Question about probability in R

Andrzej · September 13, 2022, 5:47am

I would like to learn how to do such puzzles in R ?
And this is from here:

https://www.youtube.com/watch?v=8idr1WZ1A7Q&list=PLnjAqe8SsGpR2XVjG0Zf7UZ5-ABwhFPnV
Basically about obtaining 48 positive reviews out of 52 with probability = 0.95 and simulate it 10000 times.
How to do it in R ?
I have found this from SO and my intuition tells me that I have to somehow adapt this, am I right ?
https://stackoverflow.com/questions/64822613/probability-of-x-elements-chosen-from-the-same-group

nirgrahamuk · September 13, 2022, 9:07am

choose(50,48)*.95^48*(1-.95)^2

sidenote: There is no simulation involved in this; simulation would be an alternative to this analysis.

A function could be written to generalise

p_given_s <- function(pos,neg,s){
  choose(pos + neg,pos) *(s^pos)*((1-s)^neg)
}

p_given_s(48,2,.95)

FactOREO · September 13, 2022, 9:20am

Hello,

what you have inserted is just a usual binomial distribution and not a typical conditional distribution. So your given formula is just the probability of drawing 48 successes out of 50 trials, with a probability of success equal to 0.95.

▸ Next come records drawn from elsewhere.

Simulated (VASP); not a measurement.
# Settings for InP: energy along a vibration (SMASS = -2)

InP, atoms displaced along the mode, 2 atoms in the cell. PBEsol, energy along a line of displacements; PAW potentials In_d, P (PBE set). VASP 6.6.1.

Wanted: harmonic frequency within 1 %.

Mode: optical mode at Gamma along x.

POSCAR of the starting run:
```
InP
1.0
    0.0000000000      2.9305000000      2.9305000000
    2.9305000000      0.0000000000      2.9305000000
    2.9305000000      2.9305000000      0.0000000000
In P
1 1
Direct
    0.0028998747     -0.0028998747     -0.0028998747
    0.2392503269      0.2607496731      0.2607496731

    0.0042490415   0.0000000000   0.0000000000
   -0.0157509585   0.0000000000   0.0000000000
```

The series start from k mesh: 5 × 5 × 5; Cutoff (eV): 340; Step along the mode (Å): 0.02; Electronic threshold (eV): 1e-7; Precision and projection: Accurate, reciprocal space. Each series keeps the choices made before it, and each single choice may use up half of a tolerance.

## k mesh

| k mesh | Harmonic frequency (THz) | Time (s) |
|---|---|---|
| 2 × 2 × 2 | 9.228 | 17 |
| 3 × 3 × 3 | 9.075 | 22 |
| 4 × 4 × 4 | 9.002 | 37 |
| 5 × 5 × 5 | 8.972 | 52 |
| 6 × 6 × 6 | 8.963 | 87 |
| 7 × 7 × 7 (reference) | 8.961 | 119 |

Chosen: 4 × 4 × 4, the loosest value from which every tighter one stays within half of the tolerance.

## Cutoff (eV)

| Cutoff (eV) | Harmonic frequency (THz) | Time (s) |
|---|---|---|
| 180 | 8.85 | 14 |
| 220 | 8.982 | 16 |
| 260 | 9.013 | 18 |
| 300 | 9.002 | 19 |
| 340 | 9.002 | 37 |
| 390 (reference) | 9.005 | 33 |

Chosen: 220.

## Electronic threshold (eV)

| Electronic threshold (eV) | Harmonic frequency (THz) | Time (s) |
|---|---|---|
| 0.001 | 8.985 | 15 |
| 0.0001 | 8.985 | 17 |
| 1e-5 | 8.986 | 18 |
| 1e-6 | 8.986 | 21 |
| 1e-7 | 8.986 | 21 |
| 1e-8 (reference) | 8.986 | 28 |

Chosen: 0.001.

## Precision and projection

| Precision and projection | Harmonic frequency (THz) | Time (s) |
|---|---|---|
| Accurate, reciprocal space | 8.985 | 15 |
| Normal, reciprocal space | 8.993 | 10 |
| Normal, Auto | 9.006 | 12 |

In this case, suppose a random variable X with X \sim Bin(50,0.95). Then, you would like to know the probability of P(X = 48). This is nothing else than the probability density function of X at the point X = 48 (e.g. f_X(48)), which can be calculated in R with the command dbinom():

dbinom(48,50,.95)
#> [1] 0.2611014

^{Created on 2022-09-13 by the reprex package (v2.0.1)}

As @nirgrahamuk mentioned, here is no simulation involved (and not needed), since it is straight up stochastics. If you want to know more about the Binomial distribution, you may want to visit Binomial distribution - Wikipedia.

Kind regards

Andrzej · September 13, 2022, 10:36am

Thank you both, @nirgrahamuk for custom function and @FactOREO for explanation.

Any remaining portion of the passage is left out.